Mechanical & Materials Engineering, Department of


First Advisor

John D. Reid

Date of this Version



Ginger, C.G., Development of Iowa DOT Combination Bridge Separation Barrier with Bicycle Railing, Thesis to University of Nebraska-Lincoln Graduate Studies, July 23, 2018.


A THESIS Presented to the Faculty of The Graduate College at the University of Nebraska In Partial Fulfillment of Requirements For the Degree of Master of Science, Major: Mechanical Engineering and Applied Mechanics, Under the Supervision of Professor John D. Reid. Lincoln, Nebraska : August, 2018.

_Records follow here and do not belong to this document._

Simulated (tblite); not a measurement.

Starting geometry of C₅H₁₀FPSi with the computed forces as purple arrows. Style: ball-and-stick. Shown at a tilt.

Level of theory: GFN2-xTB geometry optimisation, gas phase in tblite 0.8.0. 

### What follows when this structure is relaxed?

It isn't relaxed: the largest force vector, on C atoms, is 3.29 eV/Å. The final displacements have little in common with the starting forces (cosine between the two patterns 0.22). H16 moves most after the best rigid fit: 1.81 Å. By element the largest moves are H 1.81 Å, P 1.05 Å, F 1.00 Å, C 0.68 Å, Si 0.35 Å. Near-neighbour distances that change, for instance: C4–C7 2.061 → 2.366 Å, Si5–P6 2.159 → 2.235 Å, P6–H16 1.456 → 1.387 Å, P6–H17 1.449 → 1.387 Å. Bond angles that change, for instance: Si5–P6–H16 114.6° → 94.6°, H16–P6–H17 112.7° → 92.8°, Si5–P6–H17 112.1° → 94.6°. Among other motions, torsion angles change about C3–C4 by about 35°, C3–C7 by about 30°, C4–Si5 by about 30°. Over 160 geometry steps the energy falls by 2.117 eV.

Copyright (c) 2018 Chaz M. Ginger


The Iowa Department of Transportation typically builds separation barriers between vehicle and pedestrian/bicycle facilities when sidewalks or trails are present on vehicular bridges. Currently, Iowa DOT employs a combination bridge rail that utilizes a concrete parapet that previously had been successfully evaluated to National Cooperative Highway Research Program (NCHRP) Report 350 Test Level 4 (TL-4) criteria for these situations. While the parapet had been successfully evaluated, the combination bridge rail system as a whole had not been evaluated to any crash test standards. Iowa DOT desired that researchers at Midwest Roadside Safety Facility (MwRSF) design and test a combination bridge separation barrier to current Manual for Assessing Safety Hardware (MASH) TL-2 standards to use in place of their current, untested system.

During this effort, previous combination rails, low-height vertical parapets, and zone of intrusion (ZOI) studies were reviewed to provide guidance on system design. A simulation effort was also performed to aid in height selection of the parapet, as well as placement of the attached bicycle rail to reduce the amount of negative vehicle-to-rail interaction with the system. Using the information gathered during the review of previous systems and simulation effort, a full system design was produced. It was then recommended that the proposed system be evaluated to MASH test designation 2-11 in order to assess the system’s performance during a vehicle impact scenario.